Essential Energy Update: The Daily Telegraph article, 20 February 2026

22 February 2026

Essential Energy notes The Daily Telegraph article published on 20 February titled “Essential Energy’s $60m senior manager surge revealed”. The article draws several conclusions that do not accurately reflect how Essential Energy operates or how customer charges are determined.

To clarify the record, Essential Energy responds to the claim that senior manager numbers are driving higher electricity bills:

Essential Energy’s position:

  • Essential Energy does not set electricity prices.
  • Essential Energy’s revenue is determined by the Australian Energy Regulator (AER), which sets a strict revenue ceiling every five years based only on costs it independently assesses as efficient.
  • Within a five-year regulatory period, Essential Energy cannot earn a dollar more from customers than the AER allows, regardless of how many staff are employed or how much they are paid.
  • Price increases cited in the article rely on outdated estimates and incorrectly include pass-through costs that are unrelated to Essential Energy, including the cost of running the transmission network.
  • Essential Energy is not taxpayer funded.

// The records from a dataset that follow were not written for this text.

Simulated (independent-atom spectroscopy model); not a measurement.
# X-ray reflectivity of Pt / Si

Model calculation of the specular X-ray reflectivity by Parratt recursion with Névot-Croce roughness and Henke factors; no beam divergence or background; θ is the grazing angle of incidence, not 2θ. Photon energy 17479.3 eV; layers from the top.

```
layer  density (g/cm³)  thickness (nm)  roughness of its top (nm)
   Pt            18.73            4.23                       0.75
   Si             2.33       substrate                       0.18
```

Context about Essential Energy’s network

  • Essential Energy provides electricity distribution services across around 95 per cent of New South Wales and parts of southern Queensland.
  • Essential Energy operates and maintains more than 190,000 kilometres of poles and wires and supplies approximately 900,000 connected customers, many in rural, regional and remote communities.
  • The scale, geography and technical demands of the network mean the cost to serve customers is higher than for metropolitan distribution networks (that have far higher customer density than Essential Energy).
  • Essential Energy operates within a tightly regulated framework and remains focused on keeping communities connected and safe, particularly during severe weather and emergency events, while meeting the growing technical demands placed on the electricity network.